What’s wrong with the Ordnance Survey?
Much clearer & with vast amouts of deatail if one zooms in.
For comparison a readily available on-line version is shown Here
I’ve eaten at the “secret canteen” at Changi airport, though it was nearly 30 years ago. Nice to hear it is still there. I suspect I would need to be told how to find it again. I also found well-concealed cheap hawker stall markets for locals, for example in a multi-storey car park, close to the city centre.
The article on cycling in London mentions a journey time estimate for a cycling journey from TfL’s cycling route planner. These estimated route timings, I find, are hopelessly optimistic, because they are just distance multiplied by a standard speed. These speeds seem to assume you never have to wait or slow down for at junctions and other hazards. Especially in central London, this can be a lot. For example my daily ride across central London from station to office has 14 lights-controlled junctions in about 2.3 miles, and I have carefully chosen the route to keep junction delay down. If a lights controlled junction has, a say, 90 second lights cycle with 15 seconds green in your direction, and you arrive at it randomly, then the 5/6 of the time you arrive at it and the light is red, then you will have an average delay of 75/2 seconds, so your average delay at such a junction is 31 seconds. If that is typical, as I am afraid it increasingly is as lights cycles are often being extended, then I have 7 mins traffic lights delay in 2.3 miles, which is almost long enough (for me) to ride 2.3 miles on a flat open road.

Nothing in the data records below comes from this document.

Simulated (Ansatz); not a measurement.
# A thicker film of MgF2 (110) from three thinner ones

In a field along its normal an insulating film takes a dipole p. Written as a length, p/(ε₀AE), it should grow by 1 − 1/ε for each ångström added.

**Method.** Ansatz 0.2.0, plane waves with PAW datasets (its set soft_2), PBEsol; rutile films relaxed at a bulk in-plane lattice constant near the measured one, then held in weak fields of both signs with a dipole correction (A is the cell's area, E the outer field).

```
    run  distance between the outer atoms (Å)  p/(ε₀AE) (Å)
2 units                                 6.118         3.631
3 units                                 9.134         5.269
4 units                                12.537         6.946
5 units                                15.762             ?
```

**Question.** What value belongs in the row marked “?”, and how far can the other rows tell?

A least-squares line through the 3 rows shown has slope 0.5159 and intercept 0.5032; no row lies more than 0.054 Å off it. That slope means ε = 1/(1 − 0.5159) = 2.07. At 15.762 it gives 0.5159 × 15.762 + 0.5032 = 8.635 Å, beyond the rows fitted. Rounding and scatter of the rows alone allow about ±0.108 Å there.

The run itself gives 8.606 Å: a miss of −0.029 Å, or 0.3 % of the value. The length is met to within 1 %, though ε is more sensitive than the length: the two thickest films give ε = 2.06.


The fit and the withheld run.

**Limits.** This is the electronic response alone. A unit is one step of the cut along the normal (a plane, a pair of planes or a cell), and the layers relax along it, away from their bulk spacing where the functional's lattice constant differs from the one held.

My cycling journey time has been increasing because the West End Project has generally resulted in lengthened traffic light cycles, which adds up to increased delay. I’m afraid my “I obey traffic lights all the time” attitude has been severely tested by some of this, especially by some new sensor controlled lights that can decide not to give you a green at all. Oh yes, and there has almost never been a time in the last 20 years when there hasn’t several sets of roadworks impeding my preferred route, and sometimes requiring quite tricky rerouting, hardly ever signposted, to get past.
My cycle journeys through central London are optimised to avoid routes with traffic lights, especially those with long dwell times. It may be more of a weave through the back streets, but it’s far more pleasant certainly not slower. It takes time to perfect these routes by trial and error. There are several places where I save time and junction-faff on ‘Superhighway’ routes by going just one block parallel. There are also places where new infrastructure has disrupted my previously free-flowing route, but it’s usually an improvement overall.
Singapore airport is good airside too. Makes a journey to Australia very bearable when you can get some good kip in free to use recliners in quiet lounges.
@Ivan – I’ve eaten at the “secret canteen” at Changi airport, though it was nearly 30 years ago. Nice to hear it is still there. I suspect I would need to be told how to find it again.
‘For the Terminal 2 canteen, locate Starbucks on level two and take the nearest lift to the car park at level 3: from here walk up the staircase, turn left and look for the unlabelled iron door.’
The canteens have always technically been available to the public since being built in 1981 (Terminal 1) and 1991 (Terminal 2): the airport just didn’t realise people would want to eat at them. It’s a trip down memory lane to what food courts in Singapore used to be like in terms of pricing and retro design.
Answer to Greg Tingey.I have heard that local councils don’t use Ordnance Survey Maps as they have to pay to use them and the maps are expensive so boroughs use free Google Maps instead.
@Greg and @Jason
Yes, OS maps are the gold standard for UK mapping, and we should be proud of the quality compared with other national mapping agencies, but they are pretty expensive to licence. Presumably this is because the licensing fees are the main source of income for Ordnance Survey, whereas the Google Maps licensing fees are just pin money for Google….
I believe councils should be able to use the Public Sector Mapping Agreement to use OS data for free. Whether that extends to providing it to the public for free or not, I’m not sure.
PP
Particularly as the example I quoted (above) is a joint London Councils/GLA project, available to the public, with OS “25-inch” openly available …..
Gregg, the OS map is also zoomable over the rest of the country.
Mike
Yes, I know – wonderful, isn’t it?
I’ve found the new cycle infrastructure to be slower, but, it’s hard to begrudge that when it makes journeys possible by bike for people who’d never have been able to cycle before.
10 meters of dangerous junctions would mean I don’t take my toddler on a 2km cycle journey, for example.
Asking current cyclists what works for them does mean you’ll only get answers about what works from people who are already mostly comfortable on the roads as they are today.
Additional car parking at Manchester Piccadilly? It appears that ever since HS2 was authorised, it has been left to engineering consultants to determine its development. From the start they have favoured segregation, engineering prowess, and car access. It’s like a rerun of the 70s.